Last year, the government concluded an audit which revealed serious irregularities in the redistribution of land seized from white commercial farmers in 2000 and allocated to indigenous people. In an interview in April, Land, Agriculture, Water, Fisheries and Rural Resettlement deputy minister Vangelis Haritatos said: “The initial land audit was 16 000 but now it has gone to 100 000 farms .
“The usual issues that came out in the first land audit like double allocation and multiple farm ownership also came out. It’s an issue our ministry is committed to solve.
“That is why we are looking at farm sizes. Some farms were over maximum sizes. There are a number of issues that the Land Commission is looking at,” he added.
Low agricultural output in the country has also been attributed to the fraudulent allocations and other gross irregularities where land has been allocated to non-deserving applicants through illegal channels.

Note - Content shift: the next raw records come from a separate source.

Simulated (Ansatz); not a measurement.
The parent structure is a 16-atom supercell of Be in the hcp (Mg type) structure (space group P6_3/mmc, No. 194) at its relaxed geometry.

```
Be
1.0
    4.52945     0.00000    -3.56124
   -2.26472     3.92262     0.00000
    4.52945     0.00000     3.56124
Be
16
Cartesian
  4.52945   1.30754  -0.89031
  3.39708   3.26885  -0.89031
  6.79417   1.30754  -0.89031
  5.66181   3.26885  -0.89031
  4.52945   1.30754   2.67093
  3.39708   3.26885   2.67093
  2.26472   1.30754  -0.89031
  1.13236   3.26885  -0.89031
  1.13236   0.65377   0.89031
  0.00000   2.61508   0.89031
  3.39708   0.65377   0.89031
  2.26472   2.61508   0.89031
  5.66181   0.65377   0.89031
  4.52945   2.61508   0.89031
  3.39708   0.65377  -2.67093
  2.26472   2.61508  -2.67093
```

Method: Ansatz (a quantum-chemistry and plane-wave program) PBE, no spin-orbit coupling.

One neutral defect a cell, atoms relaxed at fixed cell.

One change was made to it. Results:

It is estimated that the Agriculture ministry has over 100 000 land seekers on the waiting list and the officials are preying on them as the demand for farmland skyrockets.
There are further revelations that some land officers have been fraudulently parcelling out farms through issuance of offer letters signed by former minister Didymus Mutasa in a scam that has since prejudiced a number of desperate land seekers. The current audit is expected to address some of the issues that were highlighted in the last audit.